The case of Rafiq is only one example of the overall situation of the country’s teaching profession.
Rafiq dreamed of changing the education system after being appointed as a primary school headmaster in the non-cadre 34th Bangladesh Civil Service.
He joined a school in Gaibandha with much enthusiasm and tried his best to make his institution a place for better primary education.
But, it did not take long for him to be disillusioned. Consequently, he left the job.
Poor salary, a lack of social value and other facilities were behind the decision.
Now, Rafiq works as an officer at the Bangladesh Bank. The case of Rafiq is only one example of the overall situation of the country's teaching profession.
"Teachers have a vital role in building of a nation. But in Bangladesh, they have no social value. That is why talented students quit this profession," said
Pathan Md Saiduzzaman, who also left teaching and joined the administration through the 34th BCS.
The government appointed 898 primary school headmasters, a non-cadre and second-class post, from the 34th BCS and another 350 from the 36th.
At least 60 percent of these teachers left their job.
The scenario at the public universities is quite different as teachers there enjoy more economic and social value. But the condition of secondary and higher secondary schools and even degree or honours level colleges is not like that.
According to a 2017 report by the Implementation Monitoring and Evaluation Division (IMED) of the planning ministry, 60 percent students think they require private tuition to understand creative questions properly. Another report by the Directorate of
Secondary and Higher Education said over 50 percent teachers were unable to prepare creative questions for their students.
According to the data of the Bangladesh Public Service Commission, more than 4.12 lakh candidates applied for 1,903 posts in the 40th BCS.
But less than 1 percent of these applicants chose general education as their first preferred field of profession.
Officials from the education ministry said the government is concerned about the situation.
They said reformation in the system is a must.
Secretary for primary and mass education Md Akram-al-Hossain said, "We are working to reduce the discrimination in teachers' salaries."
Senior Secretary of the education ministry Md Sohrab Hossain said, "We are trying to take teachers to a prestigious status. We are now emphasising teachers' training so that they can produce quality manpower for the nation."
Educationist Professor Emeritus Serajul Islam Chowdhury criticised the current education system.
"The creative question system has no connection to the textbooks. It is harmful to the education system. Neither students nor teachers have a clear idea of what the creative questions mean. This has created a dependence on coaching centres and guide books," he said.
Educationist Professor Syed Manzoorul Islam said the government must ensure the social value and good salary for teachers.
"Professional knowledge and skills of teachers are the most important factors for quality education. This requires stronger training upfront and continual professional development and support to strengthen performance and the learning outcomes," he added.
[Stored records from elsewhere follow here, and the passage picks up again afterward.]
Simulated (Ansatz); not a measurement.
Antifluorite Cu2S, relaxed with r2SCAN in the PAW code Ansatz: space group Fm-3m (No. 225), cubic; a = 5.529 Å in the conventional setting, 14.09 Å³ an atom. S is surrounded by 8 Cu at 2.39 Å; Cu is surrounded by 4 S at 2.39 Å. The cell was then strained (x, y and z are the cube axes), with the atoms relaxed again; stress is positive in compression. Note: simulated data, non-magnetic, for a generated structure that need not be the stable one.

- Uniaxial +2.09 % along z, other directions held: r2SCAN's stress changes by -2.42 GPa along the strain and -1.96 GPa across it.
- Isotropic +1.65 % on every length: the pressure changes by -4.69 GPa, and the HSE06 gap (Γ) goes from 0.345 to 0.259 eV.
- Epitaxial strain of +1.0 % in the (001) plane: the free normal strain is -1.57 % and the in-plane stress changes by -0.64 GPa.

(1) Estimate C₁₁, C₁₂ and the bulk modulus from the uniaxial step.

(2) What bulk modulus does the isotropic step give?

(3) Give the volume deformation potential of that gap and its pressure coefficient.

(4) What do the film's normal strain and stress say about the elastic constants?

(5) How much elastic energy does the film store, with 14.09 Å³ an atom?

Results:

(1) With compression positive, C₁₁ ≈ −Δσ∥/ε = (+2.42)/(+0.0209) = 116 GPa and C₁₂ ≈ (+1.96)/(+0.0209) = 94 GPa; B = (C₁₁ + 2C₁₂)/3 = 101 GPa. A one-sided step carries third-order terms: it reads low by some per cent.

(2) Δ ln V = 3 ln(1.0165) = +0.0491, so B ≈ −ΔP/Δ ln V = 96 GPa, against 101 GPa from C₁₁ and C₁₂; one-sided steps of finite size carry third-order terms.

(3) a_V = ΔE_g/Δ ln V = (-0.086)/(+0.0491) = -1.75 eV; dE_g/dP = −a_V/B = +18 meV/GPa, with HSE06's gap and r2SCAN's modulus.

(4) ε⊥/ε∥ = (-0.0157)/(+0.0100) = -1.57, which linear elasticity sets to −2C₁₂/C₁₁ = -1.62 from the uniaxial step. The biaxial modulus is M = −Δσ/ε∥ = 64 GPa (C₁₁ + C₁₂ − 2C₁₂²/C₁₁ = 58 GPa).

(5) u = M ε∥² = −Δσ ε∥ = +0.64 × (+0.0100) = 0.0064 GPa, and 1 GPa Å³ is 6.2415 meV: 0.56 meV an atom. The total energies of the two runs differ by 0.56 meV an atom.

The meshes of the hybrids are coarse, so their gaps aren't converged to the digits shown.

Teachers' training and outcome
There are around 1.34 lakh government and non-government schools in the country employing 6.24 lakh teachers. Of them, 65,000 are government schools with more than 3.70 lakh teachers.
Of the total teachers, 2.39 lakh received the Certificate-in-Education training while 11,312 received the Diploma-in-Education certificates.
According to a World Bank report, there is a huge learning gap in the schools in Bangladesh.
It observed that 35 percent of the students who passed grade three cannot even read Bangla comprehensively.
It identified the low quality of teaching practices as a major cause for the poor learning condition of the students.
"Bangladesh has to provide required and qualitative teachers, develop the workforce with market-relevant skills, promoting research and higher education with equal participation from all," the report said.
According to the Bangladesh Bureau of Educational Information and Statistics, around 2.44 lakh teachers are in the 20,467 secondary educational institutions – 63 percent of them received training.
Only 21 percent madrasa teachers are trained.
Teachers' Day 2019
With such reality Bangladesh is observing the World Teachers' Day today, the theme for this year being "Young Teachers: The Future of the Profession."
The World Teachers' Day, observed on October 5 since 1994, celebrates teachers and their role in meeting the needs of future generations.
The Sustainable Development Goal 4 of the United Nations has pledged to achieve universal primary and secondary education by 2030.
To achieve that goal the number of qualified teachers must be increased, said the UN.